Four States Vote Today on Higher Minimum Wage Rates

Arizona, Colorado, Maine and Washington are all considering ballot initiatives.

November 08, 2016

MCLEAN, Va. – Registered voters in Arizona, Colorado, Maine and Washington are voting today on ballot initiatives that seek to raise their respective state minimum wage rates, reports USA Today.

Four states on Tuesday will consider ballot initiatives to raise the minimum wage, threatening to widen the disparity between the growing number of jurisdictions that have lifted their pay floors and the rest of the country.

The news source says that Arizona, Colorado and Maine are seeking an increase in their minimum wage rates to $12 an hour by 2020; while in Washington, the rate would go from $9.47 to $13.50 an hour over the next four years.

USA Today writes: “A sweep would widen the gap between the 29 states—with 60% of the U.S. workforce—that now have base wages higher than the federal government’s $7.25 an hour, and the 21 states that remain at the U.S. minimum, according to the National Employment Law Project (NELP), a worker advocacy group.”

At least 20 states and dozens of cities and counties have approved gradual minimum wage increases in the past few years, while efforts to increase the federal minimum wage rate have been blocked in Congress.

“This is about states taking matters into their own hands,” Judy Conti, federal advocacy coordinator for the NELP Action Fund, told the news source. NELP says that about two million workers in the four states with ballot initiatives today would be affected by an increase in wages.

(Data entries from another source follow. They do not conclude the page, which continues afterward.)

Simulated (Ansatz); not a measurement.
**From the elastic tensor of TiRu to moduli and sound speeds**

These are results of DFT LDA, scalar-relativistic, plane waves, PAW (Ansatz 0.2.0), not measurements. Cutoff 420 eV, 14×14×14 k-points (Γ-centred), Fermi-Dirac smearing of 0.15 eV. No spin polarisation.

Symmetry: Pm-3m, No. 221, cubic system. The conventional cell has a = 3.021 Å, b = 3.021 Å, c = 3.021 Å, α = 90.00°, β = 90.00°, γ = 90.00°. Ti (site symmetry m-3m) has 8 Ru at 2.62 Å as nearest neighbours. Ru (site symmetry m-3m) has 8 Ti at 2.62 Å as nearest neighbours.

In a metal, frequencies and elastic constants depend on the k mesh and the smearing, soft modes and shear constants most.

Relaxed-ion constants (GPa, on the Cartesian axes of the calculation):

In an interview, U.S. Labor Secretary Thomas Perez says the “increasing divergence” among state minimum wages is intensifying the wage debate. “You shouldn’t have to win the geographic lottery to get access to a [higher] minimum wage,” he said.

Meanwhile, Michael Saltsman, research director for the Employment Policies Institute, suggests that higher minimum wages have prodded retailers and restaurants to reduce head count, and hire older and more experienced workers, which reduces opportunities for younger, less-skilled workers to enter the workforce. “You’re going to make it that much more difficult for people to find jobs at the bottom end of the career ladder,” he told the news source.

Earlier this year, California and New York approved minimum wage increases to $15 an hour by 2022, joining Seattle and San Francisco.